On February 25, 2015 the Department of Labor published a final rule effective March 27, 2015 which modifies the definition of spouse under the FMLA to include individuals in same-sex and common law marriages based on the place of celebration. The change was made in light of the United States Supreme Court’s decision in United States v. Windsor in which the Court struck down Section 3 of the Defense of Marriage Act (DOMA).
Prior to the rule change, the state of residence controlled whether or not the term spouse included same-sex or common law marriages. The place of celebration rule provides consistent recognition and FMLA rights for all legally married same-sex and common law employees regardless of where they live. The place of celebration rule also recognizes FMLA rights for individuals married outside the United States as long as one state in the United States would recognize the validity of the marriage.
Employers should be aware of a couple points:
- Civil unions are not considered marriages under the federal FMLA. However, before denying FMLA to an employee in a civil union, the employer should look to any state law benefits that may apply. For instance, the Wisconsin FMLA allows leave to domestic partners. Also, some leave types may be allowed under “in loco parentis” rules.

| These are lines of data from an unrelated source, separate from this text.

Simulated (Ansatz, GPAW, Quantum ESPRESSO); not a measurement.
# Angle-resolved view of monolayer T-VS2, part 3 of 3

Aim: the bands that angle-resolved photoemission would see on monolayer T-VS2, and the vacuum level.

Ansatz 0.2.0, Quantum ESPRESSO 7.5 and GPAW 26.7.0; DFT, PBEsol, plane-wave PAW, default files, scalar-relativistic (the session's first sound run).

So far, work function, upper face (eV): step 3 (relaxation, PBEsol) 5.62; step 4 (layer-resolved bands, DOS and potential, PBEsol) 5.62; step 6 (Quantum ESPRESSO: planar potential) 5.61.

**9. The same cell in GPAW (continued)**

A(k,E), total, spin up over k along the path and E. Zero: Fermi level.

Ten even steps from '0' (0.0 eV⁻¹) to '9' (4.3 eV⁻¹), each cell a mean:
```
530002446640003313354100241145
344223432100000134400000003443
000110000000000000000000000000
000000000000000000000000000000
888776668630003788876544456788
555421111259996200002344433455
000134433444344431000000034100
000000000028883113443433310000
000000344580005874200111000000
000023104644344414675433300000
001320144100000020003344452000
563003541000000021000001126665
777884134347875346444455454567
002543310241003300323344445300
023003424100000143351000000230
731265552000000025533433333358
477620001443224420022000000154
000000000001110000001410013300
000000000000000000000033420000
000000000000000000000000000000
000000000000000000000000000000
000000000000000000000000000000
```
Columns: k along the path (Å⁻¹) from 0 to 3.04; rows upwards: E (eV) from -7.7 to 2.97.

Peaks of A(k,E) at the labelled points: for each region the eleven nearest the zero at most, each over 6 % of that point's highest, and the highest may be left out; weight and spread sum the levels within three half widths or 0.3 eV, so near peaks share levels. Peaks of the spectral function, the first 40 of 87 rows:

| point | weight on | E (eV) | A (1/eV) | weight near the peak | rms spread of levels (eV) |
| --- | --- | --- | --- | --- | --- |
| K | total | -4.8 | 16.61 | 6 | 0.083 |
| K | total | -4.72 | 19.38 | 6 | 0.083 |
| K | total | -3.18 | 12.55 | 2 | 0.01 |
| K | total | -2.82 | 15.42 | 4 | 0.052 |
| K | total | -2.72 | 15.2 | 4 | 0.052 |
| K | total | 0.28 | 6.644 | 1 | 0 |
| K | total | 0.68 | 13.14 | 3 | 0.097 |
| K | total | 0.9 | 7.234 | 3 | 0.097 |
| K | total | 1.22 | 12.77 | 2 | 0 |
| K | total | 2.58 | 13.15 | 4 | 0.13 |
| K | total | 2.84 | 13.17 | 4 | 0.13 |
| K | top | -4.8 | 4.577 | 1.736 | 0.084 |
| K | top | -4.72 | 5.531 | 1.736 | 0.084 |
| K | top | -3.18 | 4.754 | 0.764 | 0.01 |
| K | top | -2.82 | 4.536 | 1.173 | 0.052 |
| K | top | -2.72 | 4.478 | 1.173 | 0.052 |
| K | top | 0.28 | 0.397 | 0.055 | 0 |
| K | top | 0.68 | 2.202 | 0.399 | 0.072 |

- The final rule on same-sex and common law marriage states an employee may establish the requisite family relationship either by a simple statement asserting the relationship, or by providing other documentation the employee chooses to provide such as a marriage license or court document. However, employers should not require more proof of the requisite relationship from a same-sex or common law marriage employee than it would of an employee in an opposite sex marriage.
- The rule limiting FMLA leave for spouses working for the same employer applies equally to same-sex and common law marriages.
- The rule regarding leave to care for a stepparent or stepchild is the same for same-sex and common law marriages as for opposite sex marriages.
- Nothing in the change to the definition of spouse changes or invalidates the rules regarding leave based on an “in loco parentis” relationship.